Brexit hit UK manufacturing harder than initially estimated

Published Mon, Aug 1, 2016 · 09:05 AM

[LONDON] UK manufacturing shrank more than initially forecast in July, suffering its biggest drop in more than three years.

A Purchasing Managers' Index slumped to 48.2, below the one-off flash reading of 49.1, Markit Economics said Monday in London. The index has only fallen below the 50 mark - which separates expansion from contraction - one other time since early 2013. The index was at 52.4 in June.

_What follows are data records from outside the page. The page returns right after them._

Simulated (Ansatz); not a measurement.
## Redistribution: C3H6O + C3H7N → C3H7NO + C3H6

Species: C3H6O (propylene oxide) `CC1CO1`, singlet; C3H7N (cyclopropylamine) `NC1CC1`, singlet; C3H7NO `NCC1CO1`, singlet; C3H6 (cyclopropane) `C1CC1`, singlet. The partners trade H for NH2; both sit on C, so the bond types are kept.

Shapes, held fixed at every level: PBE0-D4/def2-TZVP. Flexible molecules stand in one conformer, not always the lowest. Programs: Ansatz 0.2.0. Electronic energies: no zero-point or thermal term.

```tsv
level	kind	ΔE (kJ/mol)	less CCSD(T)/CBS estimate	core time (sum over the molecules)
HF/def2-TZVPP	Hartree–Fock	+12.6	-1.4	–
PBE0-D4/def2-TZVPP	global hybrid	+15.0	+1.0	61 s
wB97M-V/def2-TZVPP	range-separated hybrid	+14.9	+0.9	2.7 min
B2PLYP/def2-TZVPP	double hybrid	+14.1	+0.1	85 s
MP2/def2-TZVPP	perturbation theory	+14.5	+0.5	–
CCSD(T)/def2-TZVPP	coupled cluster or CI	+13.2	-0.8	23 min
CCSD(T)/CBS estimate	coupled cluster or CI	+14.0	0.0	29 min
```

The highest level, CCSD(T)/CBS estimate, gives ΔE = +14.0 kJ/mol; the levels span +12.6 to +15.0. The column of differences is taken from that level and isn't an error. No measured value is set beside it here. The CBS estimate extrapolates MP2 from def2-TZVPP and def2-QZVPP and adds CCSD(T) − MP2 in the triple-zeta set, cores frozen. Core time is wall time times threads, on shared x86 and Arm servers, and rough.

The report suggests that Britain's decision to leave the European Union may have a harsher impact on the economy than initially expected. Markit's flash estimates published last month had already signalled that business activity was shrinking at its fastest pace since the last recession seven years ago. That prompted Bank of England official Martin Weale to change tack and back his colleagues' call for easing this week.

BOE policy makers kept the benchmark rate at a record-low 0.5 per cent in July and signalled that stimulus was likely in August. The nine-member Monetary Policy Committee announces its next decision on Thursday, when it will also publish new forecasts for growth and inflation.

"The weak numbers provide powerful arguments for swift policy action," said Rob Dobson, an economist at Markit.

"The downturn was felt across industry, with output scaled back across firms of all sizes and across the consumer, intermediate and investment goods sectors."

The decline in production was the steepest since October 2012, Markit said. New orders also contracted, suggesting uncertainty in the domestic market offset any boost to exports from the weaker pound.

While manufacturing exports were the only bright spot in the initial report, Markit said that the improvement was "less marked than previously estimated" due to sluggish overseas demand. The drop in the currency pushed input-cost inflation to a five-year high.

Employment fell for a seventh month in July, with firms linking lower staffing to the drop in output and new orders.